The CAP theorem states that any networked shared-data system can have at most two of three desirable properties: consistency (C) equivalent to having a single up-to-date copy of the data, high availability (A) of the data (for updates), and tolerance to network partitions (P). This expression of the CAP theorem was introduced to open the minds of designers to a wider range of systems and tradeoffs, pushing developers and researchers to consider the structure of their systems and what is actually possible to achieve in these settings. However, the CAP theorem is an oversimplification of the realities of system development, and by following the “rules” laid out by the CAP theorem, developers and researchers are hamstringing their own efforts to design and create better distributed systems.
The author suggests that the “2 of 3” rule is misleading, noting that the original reason the CAP theorem existed was to highlight the role of partitions in the growing space of cloud computing. When partitions don’t exist, there is usually no reason to forfeit consistency or availability, meaning that in classical systems, the CAP theorem isn’t very applicable. When partitions are introduced, however, there becomes complications that can’t be generally solved. But even in these scenarios, consistency and availability aren’t necessarily binary. Availability is continuous (on a range from 0 to 100 percent) and there are many levels of consistency. Not only this, but consistency and availability need not be static. Subsystems can make different choices between CAP, and these choices may change depending on the operations, data, and even users. As such, the naive understanding of the CAP theorem lacks a complete picture of the situation, and the author asserts that the fundamental challenge of exploring these nuances requires pushing the traditional way of dealing with partitions.
The author states that, operationally, the essence of CAP takes place during a timeout, which is a period when the program must make the partition decision: cancel the operation (and decrease availability) or proceed with the operation (and risk inconsistency). Thus, pragmatically, a partition is a time bound on communication. This view means that there is no global notion of a partition (since some nodes may detect a partition while others do not) and that nodes can detect a partition and enter a partition mode. As a result, designers can set time bounds according to target response times, which allow the designers of these systems to have explicit control over consistency and availability as they need it. Thus, the challenge for designers is to mitigate a partition’s effects on consistency and availability.
Essentially, it would seem the issue with the CAP theorem, when interpreted directly, is that it omits the context of the system which is arguably the most important part. Logically, the CAP theorem is not incorrect, but it exists in the vacuum of theory. A real-life distributed system is almost guaranteed to serve some purpose, and the goal of a systems designer is to fulfill these purposes rather than appease the conditions of a theorem. By focusing on the goal of the system, one can better understand how the limitations prescribed by the CAP theorem are non all encompassing.
Through the paper, the author breaks down of the management of a partition. He states that this approach has three steps: (1) detect the start of a partition, (2) enter an explicit partition mode that may limit some operations, and (3) initiate partition recovery when communication is restored. By analyzing a partition from this perspective, the author is able to offer various solutions and approaches to these steps which can potentially resolve the realized issues of distributed systems and avoid the limitations of the CAP theorem to some extent.

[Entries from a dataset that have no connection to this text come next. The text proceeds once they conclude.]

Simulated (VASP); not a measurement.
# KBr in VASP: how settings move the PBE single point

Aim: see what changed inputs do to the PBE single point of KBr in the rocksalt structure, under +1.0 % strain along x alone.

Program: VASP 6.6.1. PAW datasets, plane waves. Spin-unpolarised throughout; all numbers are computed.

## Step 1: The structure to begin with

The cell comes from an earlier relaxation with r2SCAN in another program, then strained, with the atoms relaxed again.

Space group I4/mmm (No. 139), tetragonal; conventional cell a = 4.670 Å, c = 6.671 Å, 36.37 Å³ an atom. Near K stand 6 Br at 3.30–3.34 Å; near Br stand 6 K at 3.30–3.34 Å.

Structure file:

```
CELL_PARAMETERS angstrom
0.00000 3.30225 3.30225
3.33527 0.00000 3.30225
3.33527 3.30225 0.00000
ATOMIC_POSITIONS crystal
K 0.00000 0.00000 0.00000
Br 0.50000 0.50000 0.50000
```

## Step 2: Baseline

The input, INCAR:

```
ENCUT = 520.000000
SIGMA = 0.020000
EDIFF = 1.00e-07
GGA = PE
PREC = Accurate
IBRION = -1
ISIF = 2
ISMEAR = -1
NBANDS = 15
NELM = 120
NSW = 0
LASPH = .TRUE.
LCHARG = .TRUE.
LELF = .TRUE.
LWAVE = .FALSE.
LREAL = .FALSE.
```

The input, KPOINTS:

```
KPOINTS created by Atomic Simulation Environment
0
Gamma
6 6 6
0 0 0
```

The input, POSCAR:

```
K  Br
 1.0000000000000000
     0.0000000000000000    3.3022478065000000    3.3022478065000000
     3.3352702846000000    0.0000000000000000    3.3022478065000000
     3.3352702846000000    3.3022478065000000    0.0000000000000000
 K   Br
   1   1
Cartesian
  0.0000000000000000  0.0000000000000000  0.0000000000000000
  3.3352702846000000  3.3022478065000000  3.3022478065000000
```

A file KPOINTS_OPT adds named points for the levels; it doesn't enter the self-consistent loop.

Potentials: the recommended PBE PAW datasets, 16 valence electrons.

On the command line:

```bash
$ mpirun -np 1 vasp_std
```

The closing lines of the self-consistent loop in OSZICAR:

When a node in a system detects a partition, it can enter a partition mode. Here, the operations of the node can be limited to ensure consistency while maintaining some amount of availability. As an extreme example, when a node detects a partition it can simply refuse to perform any operation, ensuring consistency at the cost of any availability. Realistically, though, it is feasible to imagine limiting the node to operations which are safe to perform despite the partition. What constitutes safe, of course, is dependent on the application.
Consider, as an example, a user-based messaging platform. We can imagine that most messages will not be updated once they’ve been created, so allowing the user to read messages during a partition is a relatively safe procedure. It may also be considered safe to allow users to send messages in a partition since the insertion of one message should not affect the functioning of other users in the app. An example of an operation which may be considered unsafe, though, may be to change properties on channels. If two users are able to change the name of a channel, and these users become partitioned, they may both change the name of the channel simultaneously, resulting in a conflict.
Once a node resumes communication, it leaves the partition mode and enters a recovery mode. Here, the system can attempt to resolve the operations of the partitioned nodes to resume a consistent global state. The author states that the designer must solve two hard problems during recovery: (1) the state on both sides of the partition must become consistent and (2) there must be compensation for the mistakes made during partition mode.
Going back to our user-based messaging example, a node can be made consistent by inserting (and possibly reordering) messages that were created during the partition. If every message has a timestamp, we can ensure that users are able to read the messages in the correct order they were created, which is the expected functionality of the system.
On the opposite side, we may face difficulties if the users have updated data in a conflicting way. In our example, if two users edit the metadata on a channel (e.g., the channel’s name) during a partition, then we may not have a straight-forward way of resolving this during recovery. Approaches such as “last writer wins” may be tolerable, but will ultimately result in data loss. Of course, in the example of a messaging app, this data loss may be acceptable.
I believe there are a lot of different ways of classifying these systems which can inform designers of how partitions should be managed. This paper offers some examples of such systems and approaches, but doesn’t touch the subject of classification in this respect. From my perspective, it seems that there is a disconnect between the theory and the application that can (and should) be mended. For example, formulating a distributed system which attempts to achieve as much consistency and availability as possible almost requires a rejection of considering specific use-cases as there can be infinite use-cases. Solving the problem in general removes this issue, but at the cost of leveraging properties of such specific systems. On the other hand, building a system for one specific use-case means that (a) the system will likely not be reusable and (b) any situation which falls outside these considerations may be improperly handled.
I propose a second layer of refinement to the CAP theorem which acknowledges these potential specifications without losing generality. If we consider the CAP theorem to represent the most idealistic version of a distributed system, then we can possibly branch from this system into weaker versions based on their specifications.
For example, in the user-based messaging example, we can reasonably allow for some level of stochasticity relative to message timestamps. In such a system, it can seem critical that messages are inserted in the correct relative order, otherwise it can seem like a user is replying to a message that was sent after the fact. However, in reality there will almost always be a substantial amount of lag between such messages. Outside the bounds of the system, a user can only reply to a message that they’ve read, which implies that the reply will necessarily come after the original message. On top of this, the user who replies to the message can only do so after reading the message, thinking of a reply, and typing the response, which can be enough lag to compensate for any small inconsistencies in timestamps that may occur as a result of partitioning. This can result in a perceived availability from the user which might not actually exist, assuming we can keep latency within a reasonable bound.
This tolerance for temporal stochasticity is one property of weaker distributed systems which may be used to classify applications and a characteristic of many modern web applications. Such applications do not require 100% availability or perfect consistency, but are often forced to work with systems and frameworks which hinder productivity for the sake of reaching theoretical limits. This paper highlights this issue comprehensively, and I hope others take note of the low-hanging fruit offered being ignored by such systems.